Abstract
This chapter explores the factors for a successful FDI inflows into the SEECs media markets for multinational corporations. More specifically, the author extrapolates the main strategic directions for foreign direct investment (FDI) inflow to SEECs media markets with specific interest in answering the question to which media industry and where to invest the foreign capital. The research data sample includes 16 SEECs: Albania, Bosnia and Herzegovina, Bulgaria, Croatia, Serbia, Montenegro, FYR Macedonia, Cyprus, Malta, Romania, Slovenia, Turkey, Kosovo, Greece, Hungary, and Moldova. In addition, this chapter surveys and reviews the literature and research on FDI in SEECs media industry and business markets.
The purpose is to present the main findings from previous research and, from this, identify missing contextual aspects/links in existing studies that should be included in future studies. Moreover, the multiple-case study analysis in the monograph is particularly useful in illuminating the likely direction of FDI research in the developing/transition economies of SEECs media markets.

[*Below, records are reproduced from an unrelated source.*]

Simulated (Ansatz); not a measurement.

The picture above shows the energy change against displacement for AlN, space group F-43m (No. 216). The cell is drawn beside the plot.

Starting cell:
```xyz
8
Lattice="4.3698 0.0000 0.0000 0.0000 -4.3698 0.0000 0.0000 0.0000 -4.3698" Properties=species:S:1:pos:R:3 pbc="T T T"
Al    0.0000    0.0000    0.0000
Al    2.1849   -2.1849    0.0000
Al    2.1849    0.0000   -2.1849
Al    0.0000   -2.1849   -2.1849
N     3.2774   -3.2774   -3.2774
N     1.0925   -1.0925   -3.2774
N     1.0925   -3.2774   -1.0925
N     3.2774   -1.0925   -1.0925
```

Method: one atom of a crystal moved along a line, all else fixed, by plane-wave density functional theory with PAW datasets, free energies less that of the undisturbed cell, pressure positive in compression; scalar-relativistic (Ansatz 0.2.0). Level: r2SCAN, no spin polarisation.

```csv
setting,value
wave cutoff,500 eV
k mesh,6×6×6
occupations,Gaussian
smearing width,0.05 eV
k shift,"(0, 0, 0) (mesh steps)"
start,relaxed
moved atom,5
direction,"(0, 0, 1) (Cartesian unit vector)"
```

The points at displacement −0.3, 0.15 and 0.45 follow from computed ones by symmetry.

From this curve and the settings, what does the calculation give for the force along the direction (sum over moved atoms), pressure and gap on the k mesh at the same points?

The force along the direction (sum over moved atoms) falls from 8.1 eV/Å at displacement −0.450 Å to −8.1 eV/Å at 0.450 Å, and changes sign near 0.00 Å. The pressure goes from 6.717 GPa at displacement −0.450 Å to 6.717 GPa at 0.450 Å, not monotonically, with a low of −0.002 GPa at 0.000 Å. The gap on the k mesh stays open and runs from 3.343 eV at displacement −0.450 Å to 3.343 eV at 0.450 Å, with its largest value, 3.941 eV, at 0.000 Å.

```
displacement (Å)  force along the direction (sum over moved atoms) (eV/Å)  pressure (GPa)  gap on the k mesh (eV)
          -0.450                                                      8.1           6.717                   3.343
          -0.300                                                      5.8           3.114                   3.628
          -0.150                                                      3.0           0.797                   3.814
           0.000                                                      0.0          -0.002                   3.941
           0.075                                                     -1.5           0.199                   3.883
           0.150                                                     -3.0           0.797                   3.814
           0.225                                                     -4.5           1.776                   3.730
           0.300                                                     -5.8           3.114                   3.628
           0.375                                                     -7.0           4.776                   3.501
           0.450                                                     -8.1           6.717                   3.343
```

In order to meet a complex and highly competitive media business demands, the author identifies and proposes an application and implementation of new business model—the FDI hybrid media business model consisting of seven key synthetic, composite, underlying, unique, and multidisciplinary factors/indicators/propositions/dimensions/variables/indices/drivers and building blocks: (1) Media market concentration (Number of daily newspapers, radio stations, and TV stations per million); (2) ICT Competitiveness—The WEF Networked Readiness Index; (3) WIPO, Cornell University, and INSEAD Global Innovation Index; (4) The WEF Global Competitiveness Index; (5) Forecasted GDP per capita (PPP) Index, 2015–2025; (6) Forecasted Market Size via UN Medium variant Forecasted population prospects (%), 2015–2025; and (7) Average annual HDI growth (%), 2000–2013.
Additionally, the most profitable SEECs markets for FDI inflows in daily newspapers industry include Turkey, Slovenia, FYR Macedonia, and Cyprus. The FDI inflows in TV media is highly recommended to Turkey, Malta, Cyprus, and Romania. FDI in radio industry is the least profitable business because of the low consumption of this media as well as high market competition in SEECs markets. Nevertheless, SEECs markets recommended for FDI inflows in radio industry include Turkey, Romania, Slovenia, and FYR Macedonia. Conversely, the least profitable SEECs markets in daily newspapers industry include Greece, Kosovo, Serbia, and Albania. FDI inflows in TV media is least recommended to Serbia, Albania, Kosovo, and Bosnia and Herzegovina. The least profitable SEECs markets for FDI in radio industry include Kosovo, Serbia, Bosnia and Herzegovina, and Greece. Overall, the most profitable SEECs media markets for FDI in daily newspapers, TV, and Radio industry include Turkey, Slovenia, Romania, and FYR Macedonia. In contrast, the least profitable SEECs media markets for FDI include Kosovo, Serbia, Greece, and Bosnia and Herzegovina.